Archive for the ‘Trevor Cole’ Category

“Blurbs” for No Relation

Friday, January 3rd, 2014

It’s always very gratifying when other writers and prominent people agree to read your manuscript, and then offer glowing words to adorn the cover of your book. I tend to read these “blurbs” when I’m buying books, and I think others do too. So you can imagine how honoured I am to share the three blurbs that will be featured somewhere on the front or back covers of my new novel, No Relation, due to be published by McClelland & Stewart May 20, 2014.

“Terry Fallis writes with a light touch and fine sense of the inherent humanity of humour, while still addressing one of the biggest questions we all have to face: Who are you? Who are you really?”

Will Ferguson, author of 419, winner of the 2012 Scotiabank Giller Prize

“Born of a cheerful mood and a clever mind, Terry Fallis’s No Relation is an endearing book with a big heart.”

Trevor Cole, author of Practical Jean, winner of the 2011 Leacock Medal

“Terry Fallis is a brilliant and very funny writer who also understands the human heart. His words will split your side on one page, and put a lump in your throat on the next. You’ll not only come to like his quirky characters, you’ll want to meet them, and take care of them, too. Terry Fallis is a writer to watch, and more importantly, to read.”

Ali Velshi, host of Real Money on Al Jazeera America

I’m feeling very fortunate. My heartfelt thanks to Will, Trevor, and Ali for sticking their necks out on my behalf…

Mr. August reporting for duty…

Saturday, March 2nd, 2013
Amanda Leduc and Allegra Young posing in solidarity.              
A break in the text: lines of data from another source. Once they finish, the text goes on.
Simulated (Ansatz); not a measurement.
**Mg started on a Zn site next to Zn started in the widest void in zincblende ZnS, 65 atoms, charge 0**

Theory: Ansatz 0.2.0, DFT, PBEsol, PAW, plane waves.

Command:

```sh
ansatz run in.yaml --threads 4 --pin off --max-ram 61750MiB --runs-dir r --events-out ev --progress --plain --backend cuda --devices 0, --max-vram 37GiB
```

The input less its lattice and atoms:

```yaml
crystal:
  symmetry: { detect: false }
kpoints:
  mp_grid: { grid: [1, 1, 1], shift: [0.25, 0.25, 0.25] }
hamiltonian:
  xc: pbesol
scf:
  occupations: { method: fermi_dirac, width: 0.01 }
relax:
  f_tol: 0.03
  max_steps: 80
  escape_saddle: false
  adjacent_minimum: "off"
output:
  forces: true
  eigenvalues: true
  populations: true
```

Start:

I tend to remember when I’ve been asked to take all of my clothes off and pose for a photographer. It hasn’t happened that often. So I vividly recall the day Amanda Leduc and Allegra Young contacted me many months ago. They asked if I’d consider posing naked for a calendar in support of PEN Canada. My first thought was that if they were hoping to raise money, there were probably better ways than publicly releasing a naked photo of me. Still, they persisted. Then I asked who else was going to be in the calendar sharing in this, um, exposure. I was heartened to hear the names of all the stellar writers who had already agreed. Vincent Lam, Dave Bidini, Yann Martel, Angie Abdou, Miranda Hill, Trevor Cole, just to name a few. This might be fun. Then I confirmed that there would be no group shot. I’m not sure I could have handled that. (Hell, I’m not sure I can handle what I’ve already agreed to handle!) So I said yes. How could I refuse? PEN is a great cause, an important cause. Besides, how could I look Angie Abdou or Vincent lam in the eye the next time we met at a festival knowing they agreed to doff their drawers but I hadn’t. My decision was also made easier because the photo shoot wouldn’t be for months. It seemed such a long way off back then. Well, here we are in early March, and the lens cap is about to come off followed quickly by my clothes. Man, the months whizzed by.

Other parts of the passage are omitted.